Nepal: Boosting entrepreneurship among poor rural women
Chitrakali Budhamagar began her career in 2003 collecting yarn made out of 'allo' (Himalayan nettle) and selling it in the Nepalese capital Kathmandu. With the money she made selling yarn, she bought readymade garments to sell in her home village of Pyuthan, in the western part of the country.
- Since its creation in 1998, the project has helped more than 60,000 impoverished people become entrepreneurs.
- Nearly 3 quarters of programme participants have moved out of poverty (73.1%).
- The cost of helping 1 beneficiary become an entrepreneur is just 19,875 rupees (US$ 272).
- The government of Nepal has embraced the model and plans to expand the programme to all of the country's 75 districts.
Born to a poor peasant family, Chitrakali had few other options. However, in 2005, opportunity knocked.
She enrolled in a three-month skills development training programme supported by the United Nations Development Programme (UNDP) and other bilateral partners, and learned how to make a variety of allo products, including cloth materials, bags, tea coasters, mobile phone covers and wristbands.
“We micro-entrepreneurs need to expand our business,” Chitrakali said. “The women involved in this business should be trained in diversifying their products and enhancing their quality to survive in a competitive market.”
She was also able to secure a loan of Rs. 8,000 (U$105) from Nepal’s Agricultural Development Bank to start her own weaving business. An additional loan of Rs. 50,000 (US$ 655) helped her expand her business.

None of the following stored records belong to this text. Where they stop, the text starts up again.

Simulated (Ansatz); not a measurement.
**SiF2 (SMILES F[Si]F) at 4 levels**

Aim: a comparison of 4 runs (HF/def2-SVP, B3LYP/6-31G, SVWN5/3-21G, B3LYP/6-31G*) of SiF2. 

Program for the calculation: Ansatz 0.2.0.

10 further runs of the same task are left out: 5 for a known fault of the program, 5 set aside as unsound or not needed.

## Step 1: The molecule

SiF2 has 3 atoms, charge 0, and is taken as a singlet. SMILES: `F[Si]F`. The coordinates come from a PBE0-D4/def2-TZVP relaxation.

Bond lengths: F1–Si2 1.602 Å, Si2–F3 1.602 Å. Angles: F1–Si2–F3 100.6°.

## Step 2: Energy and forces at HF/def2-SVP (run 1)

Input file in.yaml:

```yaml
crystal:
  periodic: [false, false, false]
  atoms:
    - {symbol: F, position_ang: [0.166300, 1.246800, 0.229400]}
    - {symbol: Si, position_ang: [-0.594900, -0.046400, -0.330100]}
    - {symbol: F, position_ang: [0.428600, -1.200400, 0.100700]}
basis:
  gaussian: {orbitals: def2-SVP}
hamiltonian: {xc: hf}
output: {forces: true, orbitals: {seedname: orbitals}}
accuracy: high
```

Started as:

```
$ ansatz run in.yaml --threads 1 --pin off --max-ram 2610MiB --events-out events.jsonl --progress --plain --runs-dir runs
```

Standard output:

Chitrakali now has 12 employees - all rural women - and her monthly income ranges from Rs. 45,000 to 90,000 ($589 to $1178). She plans to expand her business even further by sourcing allo products from 2500 other women.
She has become a respected business leader and plays an active role in industry associations, traveling often to Kathmandu and other cities to participate in handicraft exhibitions that promote her business. She hopes that by establishing strong marketing links at home and abroad she will cash in on the allo export market, which is currently small but has potential for growth.
Most importantly, Chitrakali is a motivator for other women. She provides training in allo-processing and yarn-making to hundreds of women in neighbouring villages, opening the door to gainful employment for them as well.
“The training and guidance provided by the programme, my perseverance and family support are the reasons behind my success,” she says.
In addition to Chitrakali, the programme has helped over 60,000 entrepreneurs (68% of them women) enhance their careers since it began in 1998. More than 70 percent of the participating families moved out of poverty and about 80 percent of the enterprises started under the project continue to do business today.
The programme currently covers 38 of Nepal’s 75 districts and its success has led the government to allocate substantial funding to local government bodies to replicate the model across the country under its new Micro-enterprise Development for Poverty Alleviation Scheme. The initiative has been extended until 2017, with Au$32.3 million in funding from Australia and a total budget of US $34.2 million.